Earlier I talked about the short term issues that Exchange should address, and promised to talk about the long term issues in this post.
Oops.
There's one more. First, you have to buy into one thing: at it's fundamental level, Exchange is about communication. It's about 1:1 communication, as well as one to many. Today, we do that by email. But if other forms of communication augment email in the future, should Exchange stay stuck in the past, with email only?
No.
Let's look at one example. Today, many many people are sharing their ideas and views through blogs. Where 5 years ago people like Joe Spolsky would have started an email-based mail list, today they write with a blog.
For the author, writing a blog entry is no different than composing an email, or posting into a public folder. Why wouldn't Exchange in some future version be the right platform for that? Why would customers have to deploy another server for communication? Isn't that Exchange's job?

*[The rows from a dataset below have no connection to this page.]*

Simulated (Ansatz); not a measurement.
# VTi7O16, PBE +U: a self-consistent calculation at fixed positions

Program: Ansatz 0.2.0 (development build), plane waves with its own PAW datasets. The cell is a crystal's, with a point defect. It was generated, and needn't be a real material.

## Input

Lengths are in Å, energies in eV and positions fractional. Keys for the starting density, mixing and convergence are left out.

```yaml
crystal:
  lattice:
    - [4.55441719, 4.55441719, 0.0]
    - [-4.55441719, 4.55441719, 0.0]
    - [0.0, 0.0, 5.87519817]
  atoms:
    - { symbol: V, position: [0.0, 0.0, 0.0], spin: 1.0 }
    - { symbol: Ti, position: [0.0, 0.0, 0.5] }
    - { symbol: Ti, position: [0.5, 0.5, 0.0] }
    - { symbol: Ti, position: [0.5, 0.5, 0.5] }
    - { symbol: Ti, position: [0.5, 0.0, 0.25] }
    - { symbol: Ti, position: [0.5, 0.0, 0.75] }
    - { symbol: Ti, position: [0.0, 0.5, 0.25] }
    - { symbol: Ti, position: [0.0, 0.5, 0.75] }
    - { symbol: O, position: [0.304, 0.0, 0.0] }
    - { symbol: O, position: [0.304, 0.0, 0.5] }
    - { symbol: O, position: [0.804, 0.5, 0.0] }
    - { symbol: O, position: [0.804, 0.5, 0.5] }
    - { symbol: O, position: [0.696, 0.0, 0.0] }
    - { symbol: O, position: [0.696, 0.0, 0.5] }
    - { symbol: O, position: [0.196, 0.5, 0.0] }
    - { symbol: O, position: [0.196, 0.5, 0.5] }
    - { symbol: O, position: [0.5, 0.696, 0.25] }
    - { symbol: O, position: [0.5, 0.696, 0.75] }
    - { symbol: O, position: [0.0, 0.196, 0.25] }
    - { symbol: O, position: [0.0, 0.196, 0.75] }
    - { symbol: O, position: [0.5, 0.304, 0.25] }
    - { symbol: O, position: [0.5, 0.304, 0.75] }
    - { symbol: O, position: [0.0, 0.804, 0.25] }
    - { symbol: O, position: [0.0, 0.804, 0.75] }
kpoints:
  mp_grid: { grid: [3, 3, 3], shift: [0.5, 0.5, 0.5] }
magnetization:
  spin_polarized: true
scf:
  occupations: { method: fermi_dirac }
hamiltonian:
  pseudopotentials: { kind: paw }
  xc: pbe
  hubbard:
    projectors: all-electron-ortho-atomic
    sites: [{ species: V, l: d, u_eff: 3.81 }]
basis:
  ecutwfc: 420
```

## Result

I wish I could take credit for the insight, but I have to thank Ed Brill, the Lotus pundit, who already uses a form of Domino as his blog platform. He wrote about it in a comment to a blog post I made on the Ferris site, deploring the lack of blogging software for Windows.
OK, with that short diversion out of the way, let's go to the crystal ball and talk about the Long Term imperatives for Exchange.
Long Term
There once was a time when Microsoft said that Exchange was the answer for communication *AND* collaboration. Then, since Exchange didn't get a lot of uptake for collaboration and new products like Sharepoint came out, it became the product for communication. Other Microsoft products were the solution for collaboration.
Now, we have instant messaging, blogs, RSS clients, etc., which are all about communication, both one to one and one to many. And Exchange doesn't play with any of them. So we are left with "Exchange is the platform for communication. Unless it's real-time communication, when you should get a different product. Or, unless you mean group communication and discussions, when this one works. And if you want to communicate over a blog, sorry we can't help you. Please look at Movable Type."
And believe me, this confusion would be even worse if I brought collaboration back into the picture. Which I won't because I promised not to write too much on the topic of the long term.
Fundamentally, Microsoft's problem isn't that it has too many products. It has too many brands.
Microsoft is a large company. As a large company, it can and should offer a range of different solutions for customers. You want email? Check we have that. You want instant messaging and real-time? Gotcha right here.
Great, sign me up.
Customers are happy to see that happen because they fundamentally like dealing with a smaller number of vendors and like solutions that work together, at least in theory.
But even a company the size of Microsoft can't support an infinite number of brands.
Today, in the area of communication (and collaboration) at Microsoft you have the Windows Server brand (which has basic email), you have the Exchange brand, you have the Sharepoint brand (both Sharepoint Services and Sharepoint Portal), you have the Live Communications Server brand. Am I leaving any out?
The trouble with having all of these brands is that it costs money to develop unique personas and messages (which is a problem for Microsoft) and it become difficult to sort out the technical strategy and vision, while delivering unique value (again Microsoft's problem, but ultimately it's a problem for you.) Things get messy as individual development teams all fight for customer attention and incremental spending. Messages get confusing. Strategies are murky.
However, instead of this, you could just have the Exchange brand. As part of the Exchange family, you could buy the Exchange Enterprise edition, which allows you to deploy all sorts of communication services for your company, partners and customers, including email, real-time, etc.
Or if you were a smaller company, maybe you'd like to start with the Exchange Server Email Edition, which gives you an email platform you can start with.
Later you can add other capabilities. For example, you can deploy Exchange Document Services to give you some document management, authoring and publishing features. Or, add real time communication services.
You may be saying to yourself, "Big deal. You've renamed some products. What's the value in that?"
Yes, that's part of it. But quick, what's the brand at Microsoft for communication and collaboration? You say Exchange? Well, that's an improvement already, isn't it?
And the improvements don't stop there. All of the bickering that must take place at Microsoft about what product does what would be (somewhat) reduced. It's all in the same family now, at least. Tony Soprano would be happy. Customers get a more unified vision of the company. Feature integration, licensing policies, release dates all begin to line up.
When Sharepoint 1.0 shipped, it was based on the Exchange store from Exchange 2000. While there have been many upheavals at Microsoft on the topic of stores (e.g. Yukon, Kodiak, WinFS, etc.) I can't understand why Sharepoint just didn't latch onto the Exchange train and be part of the Exchange brand. Be the Exchange Document Manager, or Exchange Enterprise Portal or whatever.
Many decisions like that probably took place to get us to where we are today. It's time to start looking back and seeing whether those decisions still hold up.